By Bruce Levine–
CHICAGO (CBS) — Only one man has ever hit the center-field scoreboard at Wrigley Field.
The distance estimate for that kind blast from home plate are anywhere from 575 to 600 feet by experts. The reality of that ever happening was broached this week after Cubs sluggers Kyle Schwarber and Kris Bryant both hit monster home runs with howling winds swirling in the historic ballpark.
On Tuesday, Schwarber hit a 462-foot home run to right field. On Thursday, Bryant hit a 450-foot home run as well.
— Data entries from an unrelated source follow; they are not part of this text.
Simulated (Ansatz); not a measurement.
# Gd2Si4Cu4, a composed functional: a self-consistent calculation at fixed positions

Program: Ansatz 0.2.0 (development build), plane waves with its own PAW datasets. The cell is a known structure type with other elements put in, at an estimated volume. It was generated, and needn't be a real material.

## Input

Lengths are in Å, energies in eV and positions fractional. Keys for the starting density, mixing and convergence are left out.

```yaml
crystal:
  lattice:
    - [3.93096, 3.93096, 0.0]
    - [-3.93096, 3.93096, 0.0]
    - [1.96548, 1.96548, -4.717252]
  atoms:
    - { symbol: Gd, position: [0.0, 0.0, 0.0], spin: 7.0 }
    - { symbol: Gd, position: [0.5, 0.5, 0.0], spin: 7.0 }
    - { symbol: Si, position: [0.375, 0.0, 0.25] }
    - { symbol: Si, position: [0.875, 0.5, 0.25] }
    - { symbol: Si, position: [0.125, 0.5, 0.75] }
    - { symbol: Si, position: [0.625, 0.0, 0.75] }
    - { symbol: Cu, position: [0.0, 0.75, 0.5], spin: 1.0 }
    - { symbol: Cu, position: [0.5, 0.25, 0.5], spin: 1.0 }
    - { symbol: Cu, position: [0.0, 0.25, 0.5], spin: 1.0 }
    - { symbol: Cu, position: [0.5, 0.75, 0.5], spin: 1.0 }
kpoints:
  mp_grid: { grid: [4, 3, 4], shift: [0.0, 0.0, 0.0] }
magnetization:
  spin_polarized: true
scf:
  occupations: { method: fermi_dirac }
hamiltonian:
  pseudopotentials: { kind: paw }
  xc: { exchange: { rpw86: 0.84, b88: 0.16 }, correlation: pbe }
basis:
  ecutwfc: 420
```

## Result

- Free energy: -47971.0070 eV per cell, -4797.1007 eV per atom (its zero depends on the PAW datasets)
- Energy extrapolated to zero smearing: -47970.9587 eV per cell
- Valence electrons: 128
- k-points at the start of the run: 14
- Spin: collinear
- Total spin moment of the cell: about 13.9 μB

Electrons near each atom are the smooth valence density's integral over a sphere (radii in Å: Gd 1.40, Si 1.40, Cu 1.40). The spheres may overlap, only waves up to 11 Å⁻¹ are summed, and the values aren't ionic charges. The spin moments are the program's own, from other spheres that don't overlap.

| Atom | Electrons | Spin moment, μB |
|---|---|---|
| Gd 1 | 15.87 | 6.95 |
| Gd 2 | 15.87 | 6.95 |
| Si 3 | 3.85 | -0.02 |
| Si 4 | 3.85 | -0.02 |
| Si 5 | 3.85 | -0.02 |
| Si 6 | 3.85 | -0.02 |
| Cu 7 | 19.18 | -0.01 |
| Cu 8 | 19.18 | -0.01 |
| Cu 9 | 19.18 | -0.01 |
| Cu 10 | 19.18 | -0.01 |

There will be many more tape-measure shots for those two in the next decade, but is it possible for either one to hit the historic scoreboard with a batted ball?
Cubs manager Joe Maddon won’t say never.
“I am not going to say it is impossible,” Maddon said. “It would have to be the perfect everything. The wind (would have to be behind it). You would have to get that ball high enough. Wow, it would have to be like the ball Schwarber hit (Tuesday). Maybe like the ball Schwarber hit on top of the video board two years ago (in the 2015 NLDS). That may have a shot I think. We saw guys get close during those BPs this week but not hit it. If it is 600 feet, it will not happen.”
Bryant hit the top of the new video board in left field during the 2015 season with a blast that was estimated at 495 feet. To hit the center-field scoreboard, it would take close to another 100 feet and a drive back up the middle.
“Oh no,” Bryant said of hitting the ball off the scoreboard. “No chance. That is 650 feet, 600 at least. Get me a number on how far it is and then I will answer that. Get me a real estimate, and I will give you a better answer.”
So if Maddon had to bet, would he pick Schwarber or Bryant to potentially hit the center-field scoreboard?
“Just based on the way they hit? I don’t know,” Maddon said. “I would say Schwarbs if you had everything right going together. Then again, KB seems to hit the ball there (to center) with the most authority. Dead center field power, I think KB has that there.”
Oh, and the only man to ever hit the center-field scoreboard? That was legendary golfer Sam Snead, who in 1951 drilled the board with a golf ball using a 4-iron from home plate and then cleared it with a 2-iron, according to historical accounts.